Americans have diligently recycled plastic containers, paper, glass, and cardboard for many years. We are trained to look for the little “recycle” symbol on packages and follow local regulations to ensure all waste is disposed of properly. So it may be shocking news that, despite our efforts, much plastic waste is not recycled.
On the surface, the recycling process seems straightforward. Depending on your local recycling center, you may sort your waste into separate bins or collect it together. Then you trust the company that hauls it away to take care of the rest.
But, what most Americans don’t know, is that there is a sort of seedy underbelly to the recycling world. Brokers purchase waste from American recycling centers, including what consumers assumed was recycled plastic. They will then charge a disposal fee to the center or sell it off overseas.
According to Bloomberg News, “The Global Initiative Against Transnational Organized Crime has called brokers ‘key offenders’ in the black-market waste trade, with links to major fraud and criminal gangs.” Often the black market for waste means that US trash lands in India or Asia. The problem was so severe that India finally banned nearly all plastic waste imports in 2019.
Unfortunately, that step did not stop the problem. India still allows the import of paper products because it is cheaper than wood pulp for mills. And one of the cities most notable for receiving waste paper imports is Muzaffarnagar, which lies roughly 80 miles from New Delhi.
The area is home to 30 mills and 1,500 sugar mills. And while the knowledge that mills prefer using our waste paper products isn’t upsetting, the news about what else arrives with the paper is. Most paper bales arrive in Muzaffarnagar contaminated with what Americans thought was recycled plastic.
According to Indian law, paper bales may contain up to 2% contamination from non-recycled plastic or other items. However, “India may be bringing in as much as 500,000 tons of plastic waste hidden within paper shipments annually, according to a government environmental body that estimated the level of contamination at 5%.” And if that estimate is correct, it means the amount of plastic waste entering India has doubled since they enacted the ban.

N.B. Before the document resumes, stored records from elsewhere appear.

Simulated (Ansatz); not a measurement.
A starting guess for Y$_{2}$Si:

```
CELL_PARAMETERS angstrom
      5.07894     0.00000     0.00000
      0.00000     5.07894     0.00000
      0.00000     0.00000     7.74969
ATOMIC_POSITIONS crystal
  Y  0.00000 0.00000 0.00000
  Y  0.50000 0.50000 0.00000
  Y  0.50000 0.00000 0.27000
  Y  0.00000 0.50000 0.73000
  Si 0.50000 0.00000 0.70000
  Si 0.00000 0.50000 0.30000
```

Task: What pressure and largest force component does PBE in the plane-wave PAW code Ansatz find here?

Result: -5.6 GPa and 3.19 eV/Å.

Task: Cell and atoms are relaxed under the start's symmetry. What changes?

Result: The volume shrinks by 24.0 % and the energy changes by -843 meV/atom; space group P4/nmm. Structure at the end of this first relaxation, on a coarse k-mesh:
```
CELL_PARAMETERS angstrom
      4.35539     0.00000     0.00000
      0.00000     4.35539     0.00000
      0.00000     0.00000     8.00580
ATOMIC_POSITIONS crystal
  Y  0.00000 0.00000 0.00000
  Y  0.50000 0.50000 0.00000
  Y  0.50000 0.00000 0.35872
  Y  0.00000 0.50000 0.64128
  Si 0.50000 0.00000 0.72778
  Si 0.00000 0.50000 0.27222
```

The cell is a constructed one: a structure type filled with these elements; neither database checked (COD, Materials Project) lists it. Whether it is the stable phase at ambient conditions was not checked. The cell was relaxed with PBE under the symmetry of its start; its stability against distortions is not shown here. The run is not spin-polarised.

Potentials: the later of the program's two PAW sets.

So, what happens to all that plastic? Most mills do an initial search through the paper bales looking for recycled plastic and send any items off for recycling. Contractors take the remainder.
They dump that haul at various illegal sites in the city, resulting in countless mounds of trash dotting the landscape. Unskilled workers sort through it to pull out what they can. Then the contractors sell the remainder back to sugar and paper mills to burn as fuel.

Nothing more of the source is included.